About
How can "how to videos" support research, writing, thinking and collaboration?
OVERVIEW:
There are so many things that can be easier to learn when you get a step-by-step overview of the whole process. When young children get to create "how to" videos, it can be an empowering way for students to demonstrate their learning using language, images, sound and interactivity. How-to videos can be simple or complex. When students get to explain what they know about and know how to do, it can build learner confidence. Working together on a "how-to" video builds the trust and respect that make learning fun.
1. Start with Experience. Discuss: What have you learned recently from watching other people? What have you learned recently from watching a YouTube video?
Learning by Watching: When children talk about how they learn from watching, it may be useful to introduce the idea that it can be hard to pay attention to everything all at once. How-to videos slow down a process and use a combination of image and words to help people pay attention to details and learn more effectively.
2. How-to Video Production: What's Learned? View the How To Take Care of Your Pet Video. Discuss: What did you like about the video? How did the children demonstrate creativity? How did they demonstrate collaboration? What kinds of knowledge, competencies and skills were activated by producing this video?
3. The Production Process, Step-by-Step. How might the teacher have introduced this activity? What inferences can you make about what children did at the beginning of this project, well before they picked up a camera to film the scenes? What probably happened during filming? What happened after the scenes had been filmed?
ACTIVITY: Make a list of all the steps in the process that were likely part of the learning experience as developed by the teacher and her students.
4. Make a Simple How To Video in a Collaborative Team. In a small group, work under deadline pressure to create a simple video about a simple process. Use only 5 shots to communicate to a specific target audience.

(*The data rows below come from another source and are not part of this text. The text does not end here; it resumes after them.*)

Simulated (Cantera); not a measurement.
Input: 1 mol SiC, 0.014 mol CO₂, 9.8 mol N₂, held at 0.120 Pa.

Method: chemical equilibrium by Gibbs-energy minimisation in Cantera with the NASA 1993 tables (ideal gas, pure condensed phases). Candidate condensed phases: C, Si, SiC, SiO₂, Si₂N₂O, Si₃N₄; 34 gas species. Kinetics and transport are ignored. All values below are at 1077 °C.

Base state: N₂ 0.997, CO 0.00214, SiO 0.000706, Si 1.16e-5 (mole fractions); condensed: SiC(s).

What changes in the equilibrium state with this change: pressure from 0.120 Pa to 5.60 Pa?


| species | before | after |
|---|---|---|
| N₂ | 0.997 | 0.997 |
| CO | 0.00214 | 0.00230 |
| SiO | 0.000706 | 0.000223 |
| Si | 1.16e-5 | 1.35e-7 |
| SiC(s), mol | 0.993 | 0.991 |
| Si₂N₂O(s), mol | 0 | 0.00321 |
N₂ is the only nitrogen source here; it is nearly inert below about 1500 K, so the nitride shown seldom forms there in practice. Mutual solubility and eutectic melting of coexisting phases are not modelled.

GUIDING QUESTIONS FOR REFLECTION:
- What role do notice about how creative ideas develop?
-
What do you learn about your approach to collaboration when you participate with others in creating a "how-to" video?
- What kinds of behaviors among group members promote and encourage creativity? Problem-solving?
- What kinds of content might be best learned through the process of children creating "how-to" videos?
- How could this activity be adapted for other curriculum content areas?